Earlier today, the ABS released its quarterly Business Indicators data. While much of the focus tends to be on GDP implications, we take the time today to deep dive into trends in profitability – highlighting key industry-level trends.
These trends have been helpful in explaining the much-improved Budget position. Corporate profitability has surged in Australia over the past two years, with companies’ gross operating profits now running just above $90bn per quarter. While Mining has been extremely important in driving the rise, profits for the non-mining industries have also risen strongly.
Of particular interest, we note surprising strength in profit growth for both Retail Trade and Rental, Hiring & Real Estate Services – both of which fly in the face of soft Retail Business Conditions in the NAB Survey and the correction in Housing now underway in major east coast cities.
The AUD/USD began this week at 0.7372, almost 0.7 cents higher than when markets went home on Friday night at 0.7303, as news of a US-China trade ceasefire saw a risk-positive reaction that saw a rally in the AUD. Plans for an increase in tariffs from 10% to 25% on $200bn worth of Chinese imports have been postponed, starting a 90-day timer for a US-China agreement to be reached. While clearly good news, the US-China relationship remains strained and there are a number of contentious issues that still need to be resolved. Markets will likely remain cautious, and attentive to US-China related news flow.
There are lots of key global watch points this week. Highlights will be Fed Chair Powell’s Testimony (Wednesday), US Payrolls (Friday) and ISMs (Monday, Wednesday), the Caixin PMIs (Monday, Wednesday) – data in the US and China have both been under focus as some signs of slowing activity have emerged. Elsewhere, Brexit negotiations, Bank of Canada meeting and Canadian jobs data will keep markets busy.

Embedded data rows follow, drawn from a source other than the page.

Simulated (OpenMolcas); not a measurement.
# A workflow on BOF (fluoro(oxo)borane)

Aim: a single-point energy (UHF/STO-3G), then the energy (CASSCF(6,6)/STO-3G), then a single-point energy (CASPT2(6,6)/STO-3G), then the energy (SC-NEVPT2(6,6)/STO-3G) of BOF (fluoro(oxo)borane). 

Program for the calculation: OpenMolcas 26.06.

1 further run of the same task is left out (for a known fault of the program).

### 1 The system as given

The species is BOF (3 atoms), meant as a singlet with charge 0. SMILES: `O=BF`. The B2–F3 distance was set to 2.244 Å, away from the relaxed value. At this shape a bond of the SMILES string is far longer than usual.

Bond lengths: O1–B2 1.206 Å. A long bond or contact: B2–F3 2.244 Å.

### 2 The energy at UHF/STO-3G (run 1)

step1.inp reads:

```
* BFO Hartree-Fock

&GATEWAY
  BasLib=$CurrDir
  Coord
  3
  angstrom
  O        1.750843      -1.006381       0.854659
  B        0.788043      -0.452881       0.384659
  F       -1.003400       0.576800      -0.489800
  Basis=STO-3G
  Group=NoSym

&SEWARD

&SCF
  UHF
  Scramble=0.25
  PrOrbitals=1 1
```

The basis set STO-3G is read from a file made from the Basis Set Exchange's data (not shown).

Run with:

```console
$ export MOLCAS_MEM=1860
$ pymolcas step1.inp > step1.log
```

Locally, it’s a huge week ahead for Australian data, with Q3 GDP on Wednesday the highlight. NAB expects Q3 GDP rose a solid (but softer) 0.5% q/q, bringing year-ended growth down a touch to 3.2% (from 3.4%). In the lead up to Wednesday, GDP partials (Company Profits, Inventories, Net Exports) will be closely followed, while markets will also keep an eye out for a range of monthly activity data throughout the week with building approvals (Monday), Retail Sales (Thursday) and Trade (Thursday).
From the RBA, there’s the Board meeting on Tuesday and Deputy Governor Guy Debelle delivers a speech on Thursday titled Lessons and Questions from the GFC. There’s zero expectation of a change in policy from the Bank, but, as always, any commentary on its assessments of risks will be key.